Black Hat: Phishing on Gmail

13 Aug 2019 • 4 minute read

 breakfast bytes logo A few weeks ago I wrote a post Passwords and Multi-Factor Authentication about the scale of attacks on cloud providers and other services. At the recent Black Hat Security Conference in Las Vegas, Google's research lead for security, Elie Bursztein, discussed phishing attempts on Gmail in his session titled Deconstructing the Phishing Campaigns that Target Gmail Users.

What Is Phishing?

The first statistic is that 45% of users have no idea what phishing is. With percentages that big, you might be one of them, and so I'll start there. Phishing is sending emails that look like they come from someone legitimate but they are actually coming from an adversary. Typically the email is either trying to get you to click on something to collect usernames and passwords with a doppelgänger website, or to take some other action such as approving some purchase or wiring money.

Elie categorized campaigns into three:

  • Bulk: targeting a huge number of users with the same campaign, sending an identical email to a big population
  • Boutique: keeping the number of accounts targeted low, to help evade detection, perhaps targeting just a single organization within a single company
  • Spearphishing: extremely targeted, perhaps just to one individual and perhaps looking like it comes from their boss, or the CEO

Elie opened with what I thought was an amazing statistic, that there are over 100M phishing emails blocked by Gmail every day.

Google uses deep learning approaches to recognizing phishing emails, but he pointed out it is very different from just recognizing cats, which haven't changed through the ages. Phishing is adversarial and so the people sending them are trying to defeat the recognition algorithms, so the messages and the appearances keep being changed.

 To give you an idea of just how tricky this is, 68% of phishing emails have never been seen before. They have been tweaked so they are not precisely the same, to try and avoid detection. So every day the Gmail system has to cope with a huge amount of phishing email never seen before. Phishing attacks are short-lived, lasting just seven minutes on average from sending the first phishing email to the last of the same campaign. For bulk campaigns they last longer, over 12 hours, using botnets and trying to spread messages over as many IP addresses as possible.

Phishing is generally targeted with businesses and non-profits five times more likely to be targeted than individual users. The adversaries are financially motivated and so are looking for high-value targets. They are split as to what the phishing emails impersonate:

  • 42% email providers
  • 25% cloud services
  • 13% financial institutions
  • 5% e-commerce
  • 3.9% deliver companies
  • and a tiny tail of other types of companies

The Gmail system classifies emails into three buckets: not phishing, phishing, and maybe. In the maybe cases, Gmail shows a warning that the email is suspicious.

Why Is Phishing So Effective?

 Next, Daniela Oliveira of the University of Florida took over and talked about how phishing works by tricking the way our brains work. We have two systems for processing information, known as system 1 and system 2. These were named by Daniel Kahneman, who won a Nobel Prize. His very readable book, Thinking Fast and Slow, goes over the idea.

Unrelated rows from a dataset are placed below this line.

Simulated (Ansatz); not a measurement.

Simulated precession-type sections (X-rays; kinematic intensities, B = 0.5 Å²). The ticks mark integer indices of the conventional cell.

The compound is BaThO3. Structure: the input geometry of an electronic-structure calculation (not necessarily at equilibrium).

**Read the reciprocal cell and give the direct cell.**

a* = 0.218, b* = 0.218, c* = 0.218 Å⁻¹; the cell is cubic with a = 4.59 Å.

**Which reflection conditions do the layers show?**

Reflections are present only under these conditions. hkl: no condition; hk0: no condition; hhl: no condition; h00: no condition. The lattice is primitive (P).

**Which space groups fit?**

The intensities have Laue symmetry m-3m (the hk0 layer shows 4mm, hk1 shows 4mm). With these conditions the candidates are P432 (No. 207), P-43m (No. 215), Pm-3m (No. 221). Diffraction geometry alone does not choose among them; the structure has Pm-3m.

System 1 is fast, automatic, intuitive, and emotional. System 2 is slow, deliberative, logical, and uses more energy in the brain. Phishers construct their messages to try and get you to use system 1, where you think the message looks normal and you don't analyze everything about it in detail. Then they add more deceptive cues to the message to make them even more appealing, such as persuading you to action, framing things as a potential loss ("you have a refund"), or emotional salience ("wildfire relief fund").

How to Defend Against Phishing

Elie came back to discuss what we can do about phishing. There is no silver bullet to rendering phishing ineffective. User awareness is critical and people are less likely to click on things if they are aware of the concept of phishing. Of course, systems like Gmail try and suppress phishing mails but with the short-lived and fast mutating campaigns, it will never be 100% effective at catching emails that have never been seen before.

Two-factor authentication (2FA) is another big one, since it means that simply having your username and password captured is not enough for the adversary. Elie said that all 2FA schemes are not equal, in the order of a secondary email, text message, device prompt, security key.

Gmail can't really do this, but another thing is to vary the aggressiveness of the algorithm depending on the person. A junior employee with no ability to authorize anything is not a big risk. Someone with financial wire-transfer authority up to some limit is bigger. Someone with international wire transfer authority, or a no-limit, is bigger still.